Re: Python multithreading without the GIL [ In reply to ]

colesbury at gmail

Oct 8, 2021, 8:52 PM

Post #12 of 49 (3483 views)

Permalink

On Fri, Oct 8, 2021 at 12:24 PM Pablo Galindo Salgado <pablogsal@gmail.com>
wrote:

> When you mean "an order of magnitude less overhead than the current
> CPython implementation" do you mean compared with the main branch? We
> recently implemented already almost everything is listed in this paragraph.
>

I think I wrote that in August when "current CPython" meant something
different from today :) I'll update it.

Thanks for the links to the PRs. I'll need to look at them more closely,
but one I think one remaining difference is that
the "nogil" interpreter stays within the same interpreter loop for many
Python function calls, while upstream CPython
recursively calls into _PyEval_EvalFrameDefault.

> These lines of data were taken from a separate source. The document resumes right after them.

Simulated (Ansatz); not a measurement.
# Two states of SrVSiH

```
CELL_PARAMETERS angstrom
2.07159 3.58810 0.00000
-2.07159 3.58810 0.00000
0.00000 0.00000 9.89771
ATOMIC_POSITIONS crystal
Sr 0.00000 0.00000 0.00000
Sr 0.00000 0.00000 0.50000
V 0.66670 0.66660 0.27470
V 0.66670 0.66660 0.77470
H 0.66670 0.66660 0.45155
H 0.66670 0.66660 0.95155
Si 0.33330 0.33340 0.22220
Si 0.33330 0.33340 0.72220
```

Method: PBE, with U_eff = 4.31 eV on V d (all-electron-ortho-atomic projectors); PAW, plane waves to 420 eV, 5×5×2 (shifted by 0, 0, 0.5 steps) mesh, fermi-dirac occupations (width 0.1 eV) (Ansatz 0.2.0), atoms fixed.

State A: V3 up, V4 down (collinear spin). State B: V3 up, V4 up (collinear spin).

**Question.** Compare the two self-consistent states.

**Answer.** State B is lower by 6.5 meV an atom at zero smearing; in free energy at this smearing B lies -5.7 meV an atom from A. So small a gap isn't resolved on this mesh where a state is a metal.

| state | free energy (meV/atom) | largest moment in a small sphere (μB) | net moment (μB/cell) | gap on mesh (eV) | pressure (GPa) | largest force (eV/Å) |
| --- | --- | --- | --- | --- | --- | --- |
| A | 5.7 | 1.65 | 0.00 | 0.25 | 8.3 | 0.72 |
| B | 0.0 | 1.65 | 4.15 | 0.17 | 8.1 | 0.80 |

I've been using this mini-benchmark to measure the overhead of Python
function calls for various numbers of
arguments and keywords:
https://github.com/colesbury/nogil/blob/fb6aabede5f7f1936a21c2f48ec7fcc0848d74bf/benchmarks/call_benchmark.py

For zero, two, and four argument functions, I get:
nogil (nogil/fb6aabed): 10ns, 14ns, 18ns
3.11 (main/b108db63): 47ns, 54ns, 63ns

Re: Python multithreading without the GIL [ In reply to ]

guido at python

Oct 8, 2021, 9:45 PM

Post #13 of 49 (3483 views)

Permalink

On Fri, Oct 8, 2021 at 8:55 PM Sam Gross <colesbury@gmail.com> wrote:

> the "nogil" interpreter stays within the same interpreter loop for many
> Python function calls, while upstream CPython
> recursively calls into _PyEval_EvalFrameDefault.
>

Not for much longer though. https://github.com/python/cpython/pull/28488

--
--Guido van Rossum (python.org/~guido)
*Pronouns: he/him **(why is my pronoun here?)*
<http://feministing.com/2015/02/03/how-using-they-as-a-singular-pronoun-can-change-the-world/>

Re: Python multithreading without the GIL [ In reply to ]

drsalists at gmail

Oct 9, 2021, 8:31 PM

Post #14 of 49 (3481 views)

Permalink

On Thu, Oct 7, 2021 at 9:10 PM Chris Angelico <rosuav@gmail.com> wrote:

> Concurrency is *hard*. There's no getting around it, there's no
> sugar-coating it. There are concepts that simply have to be learned,
> and the failures can be extremely hard to track down. Instantiating an
> object on the wrong thread can crash GTK, but maybe not immediately.
> Failing to sleep in one thread results in other threads stalling. I
> don't think any of this is changed by different modes (with the
> exception of process-based parallelism, which fixes a lot of
> concurrency at the cost of explicit IPC), and the more work
> programmers want their code to do, the more likely that they'll run
> into this.
>

I'd like to encourage folks not to give up on looking for new, simpler
parallelism/concurrency formalisms.

They're out there - consider how well bash does with its parallelism in
pipelines.

The truly general ones may end up looking like Java, but I don't think they
have to be fully general to be useful.

Re: Python multithreading without the GIL [ In reply to ]

rosuav at gmail

Oct 9, 2021, 8:36 PM

Post #15 of 49 (3481 views)

Permalink

On Sun, Oct 10, 2021 at 2:31 PM Dan Stromberg <drsalists@gmail.com> wrote:
>
>
> On Thu, Oct 7, 2021 at 9:10 PM Chris Angelico <rosuav@gmail.com> wrote:
>>
>> Concurrency is *hard*. There's no getting around it, there's no
>> sugar-coating it. There are concepts that simply have to be learned,
>> and the failures can be extremely hard to track down. Instantiating an
>> object on the wrong thread can crash GTK, but maybe not immediately.
>> Failing to sleep in one thread results in other threads stalling. I
>> don't think any of this is changed by different modes (with the
>> exception of process-based parallelism, which fixes a lot of
>> concurrency at the cost of explicit IPC), and the more work
>> programmers want their code to do, the more likely that they'll run
>> into this.
>
>
> I'd like to encourage folks not to give up on looking for new, simpler parallelism/concurrency formalisms.
>
> They're out there - consider how well bash does with its parallelism in pipelines.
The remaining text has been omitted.